Ош Базары/Ошский Базар/Osh Bazaar
No street address; 3 km west of city center on пр. Чуй
Most stalls open from sun up to sun down
No entrance fee
Today I decided that I needed to experience something that I have long wanted to. Today I decided to go to my first real bazaar in Central Asia, and frankly, in the entire world. As a little boy, like anyone else, I had musings of traveling to the orient, filled with far-away people speaking strange languages, hustling and bustling, selling, bartering and buying anything they could. I imagined this electricity in the air and constant movement. In essence I pictured a bazaar to be the beating heart of any South/Central/West Asian city. The bazaar I went to is called Ош Базары in Kyrgyz and Ошский Базар in Russian. It also does not have a proper street address. This is not so uncommon in Kyrgyzstan and most of the locals do not find this strange. Certainly any cab driver will know exactly what you mean if you just tell him you want to go to Ош Базары.
On the cab ride over to the Ош Базары/Ошский Базар (Osh Bazaar), it would be dishonest to say I wasn’t at least slightly worried that it wouldn’t be all I pictured as the romanticized oriental bazaar from my childhood dreams. My worries were all short-lived, because everything I saw superseded my expectations.

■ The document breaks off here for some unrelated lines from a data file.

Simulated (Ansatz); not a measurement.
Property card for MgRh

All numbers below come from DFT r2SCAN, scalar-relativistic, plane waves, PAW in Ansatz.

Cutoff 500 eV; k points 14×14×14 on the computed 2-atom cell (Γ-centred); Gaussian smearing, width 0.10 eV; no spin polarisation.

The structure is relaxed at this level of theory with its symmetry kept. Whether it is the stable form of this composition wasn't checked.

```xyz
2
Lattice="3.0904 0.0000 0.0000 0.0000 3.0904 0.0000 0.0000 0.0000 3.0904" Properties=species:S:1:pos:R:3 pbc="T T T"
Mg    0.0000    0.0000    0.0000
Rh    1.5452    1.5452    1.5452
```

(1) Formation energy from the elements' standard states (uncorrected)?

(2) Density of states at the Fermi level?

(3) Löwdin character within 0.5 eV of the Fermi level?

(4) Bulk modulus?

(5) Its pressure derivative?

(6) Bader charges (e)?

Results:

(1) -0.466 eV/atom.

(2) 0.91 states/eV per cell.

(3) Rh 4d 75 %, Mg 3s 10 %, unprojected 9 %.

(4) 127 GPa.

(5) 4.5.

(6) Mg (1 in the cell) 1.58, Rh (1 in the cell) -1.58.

I left the dorms at around one, and snow was falling from the sky. There was a slight breeze that caused the snow to fall diagonally, which for some reason added to the theatricality and excitement I felt. I hopped a cab right outside school and told him where I wanted to go. The cabbie and myself both agreed on an even 200 som ($3.93) for the price to get me there. After a quick ride over, I noticed the closer and closer we got to the bazaar, the more and more people I was seeing. I was excited. I paid the fare, hopped out and headed toward the bazaar. The first thing I immediately noticed was the temperature. While it was a brisk 5 degrees Fahrenheit today in Bishkek (nothing a Buffalo boy like me can’t handle) I noticed that even though the market space was mostly outdoors, it got warmer and warmer as I got deeper into the bazaar. It was probably due to the narrow corridors, abundance of people, and fires everywhere that created a “heat bowl”, so to speak.
There was everything here, and it was everything that I imagined. From traditional Uzbek clothing, to traditional Kyrgyz rugs, to Kyrgyz military surplus gear, to power tools, to a seemingly endless emporium of dried fruits and foods where everyone was trying to get you to buy what they were selling. And this was only in the first few minutes of me being there. These people are tough, and I love that. There are elderly women who work selling items at the bazaar and probably stand outside all day in the weather, even if it is 5 degrees or slightly warmer. It is an entirely fast-paced experience. People are constantly pushing past you trying to get where they need to get to.
This was not grocery shopping as we imagine it in the West, where we go to an immaculate super market, with relaxing music playing, where we have ample amounts of personal space and everything we purchase is wrapped in some sort of sterile container. Not in the slightest. This is way more fun. There is a constant struggle inside the bazaar. Heck, I felt like I was in a competition just walking through there, and I loved it.
I would love to be able to explain how to find your way inside the bazaar, but truth be told I mostly just wandered, and I don’t think I could have found direction in there if I tried. It is a labyrinth of narrow corridors and walkways, each with different sections that had their own sections within them that fanned out like the delta of a river, which led into other sections and corridors of their own. At one point, when I was looking for a place to buy Kyrgyz rugs, I stumbled into the section with women’s clothes. I felt slightly out of place, so I started walking quicker than I would normally, being the only male there. I ended up in a large section for women’s underwear and lingerie, and I was the only male there, and I was getting some funny looks. I decided to just head back the way I came with my tail between my legs. Eventually finding the area with rugs, kalpaks, and all other sorts of traditional Kyrgyz goods, I bought myself a nice little set of two rugs, together 1000 som ($19.63) and tried to find the way out. After I realized finding direction was futile, I decided to just pick a direction and walk straight until I found an exit. This worked.
After hopping another cab with a friendly cabbie named Osman, I studied the nice little rugs I bought. In all honesty, I felt like a kid again. I felt like Marco Polo or some explorer who decided to go and spend time in the orient. Today was a good day.